The Controversial Return of the Extinct Little Blue Macaw

The Controversial Return of the Extinct Little Blue Macaw
Image by Martin Kukla from Pixabay

Who hasn’t seen the adorable animated movie Rio? The one about the blue macaw parrot named Blu, who flies to Rio de Janeiro to meet the last living female of his species, Jewel. Eventually, they meet, fall in love, reproduce, and save their species from extinction.

Unfortunately, this is not how the story unfolds in real life. Did you know that in the previous 250 years, 571 species have been confirmed extinct? The little blue macaw parrot, also known as the Spix’s macaw, has been extinct in the wild since 2000. 
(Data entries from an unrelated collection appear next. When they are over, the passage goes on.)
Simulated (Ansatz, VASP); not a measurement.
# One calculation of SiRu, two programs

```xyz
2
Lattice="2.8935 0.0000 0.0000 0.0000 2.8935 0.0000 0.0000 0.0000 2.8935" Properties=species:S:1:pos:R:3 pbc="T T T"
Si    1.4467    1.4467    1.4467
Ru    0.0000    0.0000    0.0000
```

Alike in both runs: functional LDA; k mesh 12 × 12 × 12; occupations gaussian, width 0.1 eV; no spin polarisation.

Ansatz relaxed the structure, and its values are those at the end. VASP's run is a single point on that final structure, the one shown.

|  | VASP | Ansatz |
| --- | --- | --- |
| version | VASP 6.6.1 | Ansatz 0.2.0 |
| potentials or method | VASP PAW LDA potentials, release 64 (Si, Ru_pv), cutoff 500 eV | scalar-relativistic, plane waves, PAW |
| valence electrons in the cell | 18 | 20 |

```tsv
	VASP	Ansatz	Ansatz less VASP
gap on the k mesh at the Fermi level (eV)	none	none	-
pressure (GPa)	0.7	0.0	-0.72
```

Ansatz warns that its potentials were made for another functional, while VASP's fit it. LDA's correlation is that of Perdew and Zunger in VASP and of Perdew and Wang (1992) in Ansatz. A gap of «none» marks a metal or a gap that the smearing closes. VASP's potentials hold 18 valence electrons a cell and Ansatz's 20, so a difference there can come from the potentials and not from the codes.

The main reason for the extinction was mass deforestation, which led to them losing their natural habitat. 

The little blue macaw is native to Brazil, which is a problematic area in this regard. According to BBC News, a total of 4,281 sq miles of rainforest disappeared from 2019 to 2020.

Did you know that tropical rainforests are home to half of the world’s plants and animals? If we are not mindful of our lifestyle and habits, there will be severe consequences on various plant and animal species worldwide. 

The good news is that 52 little blue macaw parrots who were bred in captivity were brought back to Brazil in hopes of being reintroduced into the wild in the near future. Those were 26 males and 26 females. 

The return is possible thanks to the German-based Association for the Conservation of Threatened Parrots (ACTP). However, there’s a controversy surrounding ACTP due to the lack of transparency regarding the funding.

Martin Guth, the founder of ACTP, has been under investigation due to possible involvement with the illegal wildlife trade. There are also accusations of laundering money for European organized crime. 

Upon digging further, reporters found that Guth has spent time in prison for kidnapping and extortion. Guth responded only by saying he prefers to keep his personal life and his projects separate from each other.

The troubling question comes down to whether we should turn our back on who breeds and reintroduces these birds. Or should we ask more questions about the motives behind the organizations that do so?